SQL 2012 Updates/Joins pulling incorrect data

ITTrucker · February 23, 2017, 9:02pm

Terrible title, but we have had some instances of various SQL stored procs/cursors/SSIS packages that do something wrong that we cannot replicate. Is there any known data integrity issue that could potentially arise with SQL 2012 running on a VMWare machine with an old slow crummy SAN (V-Motioning between resource groups), and Veeam backups running their Explorer for Microsoft SQL Server?

Here are a few examples:

We have a SSIS package that takes a file and copies it to two servers and then imports into two separate databases and then runs a bunch of stored procedures to update the data. There is different amount of data in the affected tables between the two servers/databases, but the schemas and stored procs are the same. A few times, one of the records in one database was updated incorrectly (records matched on criteria that was not matching), but it was fine in the other database. The job runs overnight and the discrepancy was caught by another job right after so it was not a user issue.
There was a stored procedure that had a cursor that looked something like:
DECLARE @Groups VARCHAR(5);
DECLARE curG CURSOR FOR
SELECT ID FROM Group where SomeBitField = 1
open curG
FETCH NEXT FROM curG INTO @Groups
WHILE @@FETCH_STATUS = 0 BEGIN
--Do stuff WHERE Group = @Groups

And it proceeded to update a group where SomeBitField = 0. These fields only exist in the database, there is no front end for them, SomeBitField for that group has always been 0.

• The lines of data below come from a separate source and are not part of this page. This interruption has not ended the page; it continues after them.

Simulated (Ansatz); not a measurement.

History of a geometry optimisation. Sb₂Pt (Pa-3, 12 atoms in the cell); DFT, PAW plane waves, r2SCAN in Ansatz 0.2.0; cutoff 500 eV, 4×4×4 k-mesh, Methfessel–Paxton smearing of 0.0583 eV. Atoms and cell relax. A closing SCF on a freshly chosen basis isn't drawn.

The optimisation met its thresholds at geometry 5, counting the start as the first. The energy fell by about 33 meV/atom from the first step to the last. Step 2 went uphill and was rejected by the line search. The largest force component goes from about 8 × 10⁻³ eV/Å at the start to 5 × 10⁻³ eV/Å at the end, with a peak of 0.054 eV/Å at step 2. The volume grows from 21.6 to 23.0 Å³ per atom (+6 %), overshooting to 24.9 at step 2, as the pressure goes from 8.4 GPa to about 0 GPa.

We have an SSIS job that runs after business hours that has a series of SQL commands. One of them creates some records if they match a criteria and then sends an email if there were records created. The job ran and created the records and sent the email, but the records shouldn't have been created. Our IT team has a backup of the database from an hour before the job ran and the job ran against that and didn't create records, I have a backup file that I restored to a training environment and it didn't create the records, and when I run the queries on the server where the records were created, it doesn't flag any new records.

So it's a mix of SSIS jobs, cursors, stored procedures, and while it's rare, it's concerning. Any time that we have seen these, if the job/process is re-run in a backup or training environment, it never fails so we can't repeat the issue.

It's not the same tables affected and it's not every time, it seems sporadic. I'm concerned that there might be some issue with slow congested disk while Veeam is trying to "quiesce" the database for a backup and VMWare is VMotioning the server, and there's some sort of indexing issue or other thing that's happening and data is changing out of the normal running database?

Kristen · February 25, 2017, 10:57am

Is there anything in the code you are referring to, or ANY OTHER CODE that might be running at the same time, that is using NOLOCK? (If you are not sure you could run SQL Profiler during the overnight time interval and (I think) a FILTER for NOLOCK should be 100% accurate in finding any occurrences within SQL statement [inside SProcs] (except perhaps if WITH ENCRYPTION is used on any SProcs). Would need testing though to be sure that all SQL statements, either adhoc or within SProcs, get "monitored"

Are you using Read Committed Snapshot and your query is referring to a copy, of the same row, that was just updated / selected / whatever in the same session? In such instances you are likely to need a LOCK between the first and last references to that row.

ITTrucker · February 27, 2017, 4:48pm

There's only one stored procedure in the database with a NOLOCK on it it's a aspnet proc which is hitting 3 aspnet_ tables and looks like it's never been run (at least not since last reboot a few weeks ago).

I don't see any stored procedures with the text '%ISOLATION%' or '%COMMITTED%' in them, the database is set to the default Is Read Commited Snapshot On : True

The problem doesn't occur every night so it's tough to pinpoint. Everything that runs overnight is scheduled at a specific time, no folder pollers or anything that is trigger based, and we try to stagger jobs as much as possible to prevent any issues so I would think we would be able to replicate the issue, but we can't.

Kristen · February 28, 2017, 9:22am

If you, say, update a Row and then use that row in a subsequent statement the original value (at the start of the batch) will be used (unless you provide a locking hint). So that could be a cause. It would be reproducible though.

Could that be the problem? (Seems slightly improbable as it would be consistent, and therefore more likely to occur every night).

NOLOCK is much more likely to cause "unexplained & unrepeatable" outcomes. I have an alert here on 601 "Data movement during NOLOCK". My experience is that this will ONLY trigger on a small number of NOLOCK conflicts (the rest are the dangerous ones where a query sees some index entries twice, or misses some altogether), but if you put an Alert on that AND you get any hits then NOLOCK is definitely present AND causing side-effect problems. Silence tells you nothing though, unfortunately

If you restore a backup, from before an update that did have an error-outcome, onto a test server and run the batch update there do you get the same wrong-data? That would rule out/in the effects of concurrent processes, so would isolate whether it is interference (hard to reproduce) or something reliably reproducible and thus fixable in coding.